There isn’t anything inherently wrong in trying to be a more convincing person, but I have seen in myself how it can become a distraction. I can be so concerned with being able to say things well, that I forget to gain a personal testimony of the things I am even trying to say! This is once again cleaning the outer vessel only.
The best preparation for communicating the gospel is by living it earnestly and whole-heartedly, without worrying about what the external appearance will be. As Jesus promises, those that first clean themselves within will find that the outside takes care of itself. I have seen how those that simply try to purify their hearts end up also becoming more intelligent, kind, and sincere without even trying.
Then said Jesus unto the twelve, Will ye also go away?
Then Simon Peter answered him, Lord, to whom shall we go? thou hast the words of eternal life.
And we believe and are sure that thou art that Christ, the Son of the living God.
Again, the kingdom of heaven is like unto a merchant man, seeking goodly pearls:
Who, when he had found one pearl of great price, went and sold all that he had, and bought it.
To whom shall we go? thou hast the words of eternal life.
Not all of Jesus’s followers stayed with him. Sometimes the doctrine he taught caught them off guard, and disciples that were offended by the message abandoned him. At such a time he turned to the twelve and asked if they, too, would leave him.

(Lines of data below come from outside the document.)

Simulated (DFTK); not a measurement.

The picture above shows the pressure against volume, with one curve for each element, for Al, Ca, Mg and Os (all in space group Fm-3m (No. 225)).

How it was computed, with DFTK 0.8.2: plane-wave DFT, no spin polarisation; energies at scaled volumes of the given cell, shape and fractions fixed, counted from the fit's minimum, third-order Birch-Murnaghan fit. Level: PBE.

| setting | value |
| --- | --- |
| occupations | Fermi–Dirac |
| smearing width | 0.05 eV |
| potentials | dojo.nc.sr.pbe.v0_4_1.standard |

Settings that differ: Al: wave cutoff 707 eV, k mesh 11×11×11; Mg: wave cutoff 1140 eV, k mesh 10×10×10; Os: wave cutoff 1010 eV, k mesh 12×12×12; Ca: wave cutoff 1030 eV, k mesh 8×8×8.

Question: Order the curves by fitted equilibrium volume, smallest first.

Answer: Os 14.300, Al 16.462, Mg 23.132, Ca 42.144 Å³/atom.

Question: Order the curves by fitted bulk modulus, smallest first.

Peter’s response is an important lesson to us all. The Savior offers us things that simply cannot be found anywhere else. If we leave to pursue other paths, we are closing the door on things that will never be replaced.
When he had found one pearl of great price, went and sold all that he had, and bought it.
In the parable of the merchant and the pearl, we similarly see a man who finds a treasure of greater worth than any other. It doesn’t matter what else fills his coffers, none of it can compare to this one ultimate jewel. So he lets all other possessions go, and gladly. At this point they would only get in the way.
It is worth considering whether we view the gospel of Christ with the same reverence as this merchant and Peter. Do we view at as just a nice thing that we accept parts of, but then abandon as soon as it challenges us? Or do we hold it as the ultimate treasure, irreplaceable by any other, and worthy of every sacrifice to obtain?
Now it came to pass, as they went, that he entered into a certain village: and a certain woman named Martha received him into her house.
And she had a sister called Mary, which also sat at Jesus’ feet, and heard his word.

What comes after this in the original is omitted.